Interactive checks for coordination avoidance

Interactive checks for coordination avoidance Whittaker & Hellerstein et al., VLDB’19

I am so pleased to see a database systems paper addressing the concerns of the application developer!

To the developer, a strongly consistent system behaves exactly like a single-threaded system running on a single node, so reasoning about the behaviour of the system is simple¹. Unfortunately strong consistency is at odds with performance… On the other hand weak consistency models… put a tremendous burden on the application designer to reason about the complex interleavings of operations that are allowed by these weak consistency models.

To be able to reason effectively about a system, it’s tremendously helpful to be able to rely on some things that we know will always be true. The fancy word for those is invariants, because whatever happens they never vary. A example class of application invariants is database integrity constraints. Unfortunately, under weak consistency models finding solid ground to reason about invariants is really hard:

Even if every transaction executing in a weakly consistent system individually maintains an application invariant, the system as a whole can produce invariant-violating states.

In a distributed setting with weak consistency, an object is replicated across a set of servers. Transactions occur at those replicas, which may update the local state of the object. The system periodically merges the state at replicas to prevent the system state from diverging. The fancy word for two (or more) things joining or coming together is confluence. That brings us to invariant confluence. An invariant confluent object maintains its invariants during merge operations. So if we had one of these very special objects, and we knew that every transaction preserved its invariants, and every possible merge preserved its invariants, then we’d be able to reason with some sanity again. Moreover, the system can have higher performance because it doesn’t need to coordinate:

Bailis et al. introduced the notion of invariant confluence as a necessary and sufficient condition for when invariants can be maintained over replicated data without the need for any coordination.

See Coordination avoidance in database systems for more details. That paper was published back in 2014 and showed some tremendous performance benefits, so why aren’t we all programming with invariant confluent objects already??

Unfortunately, to date, the task of identifying whether or not an object is actually invariant confluent has remained an exercise in human proof generation… Hand-written proofs of this sort are unreasonable to expect from programmers. Ideally we would have a general-purpose program that can automatically determine invariant confluence for us.

The first part of this paper addresses the challenge of making invariant confluence machine checkable. This isn’t possible in the general case, but we can design a decision procedure that works in the common case.

The second part of the paper extends the performance and reasoning benefits of invariant confluence to more objects: the idea here is that even if an object isn’t invariant confluent as a whole, we might be able to partition its state into segments that are invariant confluent within an individual segment. Then so long as we stay within a segment we can operate without coordination, but we’ll still have to coordinate when crossing segments.

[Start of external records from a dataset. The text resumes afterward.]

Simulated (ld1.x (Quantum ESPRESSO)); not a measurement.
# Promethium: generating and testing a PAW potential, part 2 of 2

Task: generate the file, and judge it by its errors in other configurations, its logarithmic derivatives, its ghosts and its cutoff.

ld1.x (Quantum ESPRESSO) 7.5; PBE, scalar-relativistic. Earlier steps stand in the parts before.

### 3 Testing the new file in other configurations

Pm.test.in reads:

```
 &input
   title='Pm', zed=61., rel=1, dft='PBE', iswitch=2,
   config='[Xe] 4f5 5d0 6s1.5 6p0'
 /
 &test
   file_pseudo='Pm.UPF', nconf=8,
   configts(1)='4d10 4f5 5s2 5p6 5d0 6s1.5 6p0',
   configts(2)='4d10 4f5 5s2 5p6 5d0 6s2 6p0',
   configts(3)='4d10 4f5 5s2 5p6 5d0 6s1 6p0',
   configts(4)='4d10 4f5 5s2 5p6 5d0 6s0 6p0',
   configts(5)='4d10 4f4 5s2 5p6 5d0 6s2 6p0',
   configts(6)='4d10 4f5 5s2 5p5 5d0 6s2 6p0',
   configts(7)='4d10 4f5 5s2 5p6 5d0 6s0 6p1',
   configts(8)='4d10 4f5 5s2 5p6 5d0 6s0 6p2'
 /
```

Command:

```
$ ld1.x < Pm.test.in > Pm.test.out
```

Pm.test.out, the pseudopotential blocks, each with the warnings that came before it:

A decision procedure for invariant confluence

My ideal developer experience here would be that I make a pull request for an application, and an invariant confluence checker runs against the code and gives me either the all clear or a concise example showing why the change breaks invariant confluence. We’re not there yet! In fact, the bulk of the paper addresses the underlying theory that makes a decision process possible, and we only get a small hint of what the developer experience might be like in the evaluation.

Consider an example in which the state of an object consists of a pair of integers $(x,y)$ and the merge operation for two pairs $(x_1, y_1), (x_2, y_2)$ is defined as $(max(x_1, x_2), max(y_1, y_2))$ . We’d like to maintain an invariant that the product of $x$ and $y$ is zero or less at all times: $xy \leq 0$ .

In the Lucy prototype, the object, its transactions, and the invariant are described in Python like this:

How is that check() method implemented behind the scenes though?

Invariant closure

Deciding invariant confluence in general is hard, but there’s a subset for which it’s a bit easier. Under invariant closure we have the property that merge operations preserve invariants. I.e., given any two invariant satisfying states, the result of their merge is also guaranteed to satisfy the invariant. Invariant closure is simpler to reason about than invariant confluence, and it’s a sufficient condition to establish invariant confluence, so this is the approach taken by existing systems.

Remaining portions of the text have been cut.